Starring: Jennifer Lopez, Ryan Guzman, Kristin Chenoweth
Directed by: Rob Cohen (“Alex Cross”)
Written by: Barbara Curry (debut)

There’s comes a point in the psychological thriller “The Boy Next Door” where one could almost argue that director Rob Cohen (“Alex Cross,” “Stealth”) and first-time screenwriter Barbara Curry had to have known what a terrible movie they created and were simply milking its awfulness as an ironic way to try and save face. How many awkwardly unfunny double entendres can you cram into a screenplay before it feels like a British spy parody, anyway? That instant quickly comes and goes when you realize everyone involved is taking their contribution on the project much too serious. It wouldn’t be surprising if Cohen and company honestly thought they were making the next “Cape Fear.” Whether that generates even more possibilities for unintended laughter depends solely on how much you enjoy watching actress Jennifer Lopez steer her newest vehicle into a brick wall. It’s not a pretty sight, but don’t feel bad if you giggle.

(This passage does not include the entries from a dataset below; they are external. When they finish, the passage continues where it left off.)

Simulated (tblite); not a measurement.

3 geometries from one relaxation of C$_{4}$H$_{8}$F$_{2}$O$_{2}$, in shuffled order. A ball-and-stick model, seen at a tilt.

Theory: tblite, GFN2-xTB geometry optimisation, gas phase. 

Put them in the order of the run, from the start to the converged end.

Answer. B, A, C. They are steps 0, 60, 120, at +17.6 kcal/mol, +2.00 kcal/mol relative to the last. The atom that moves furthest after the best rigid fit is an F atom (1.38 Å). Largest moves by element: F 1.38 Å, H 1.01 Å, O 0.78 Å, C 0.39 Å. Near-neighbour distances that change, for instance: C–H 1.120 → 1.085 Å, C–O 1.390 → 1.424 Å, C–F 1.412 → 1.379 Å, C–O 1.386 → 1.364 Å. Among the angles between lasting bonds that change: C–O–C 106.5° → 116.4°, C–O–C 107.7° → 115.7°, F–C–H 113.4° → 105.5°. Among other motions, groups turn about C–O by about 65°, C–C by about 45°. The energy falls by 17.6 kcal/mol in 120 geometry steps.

In “The Boy Next Door,” Lopez stars as Claire Peterson, a high school teacher who gets in over her head when she gives into temptation and has sex with her neighbor’s teenage nephew Noah Sandborn (Ryan Guzman). Things get complicating when Claire tells Noah their affair was a mistake, which immediately flips Noah’s psychotic switch on its highest level and causes him to start stalking Claire and threatening her with some damning evidence that would surely get her fired. With everyone fooled by Noah’s boy-next-door M.O., including Claire’s vulnerable son Kevin (Ian Nelson) and her cheating husband Garrett (John Corbett), Claire must find a way to distance herself from the creeper before he destroys her career, family and life.

With a depressingly long losing streak that arguably spans back at least 17 years, Lopez is not doing herself any favors by listening to whoever has been helping guide her movie career during this time. The paycheck is always going to be there for her, especially since she is one of the only major Latina celebrities who has been able to cross over to mainstream Hollywood with ease, but it’s a shame that she can’t see past that and find a role with substance. “The Boy Next Door” is offensively unoriginal and written with zero imagination or character depth. We’re not talking “Gigli” levels here, but it’s close.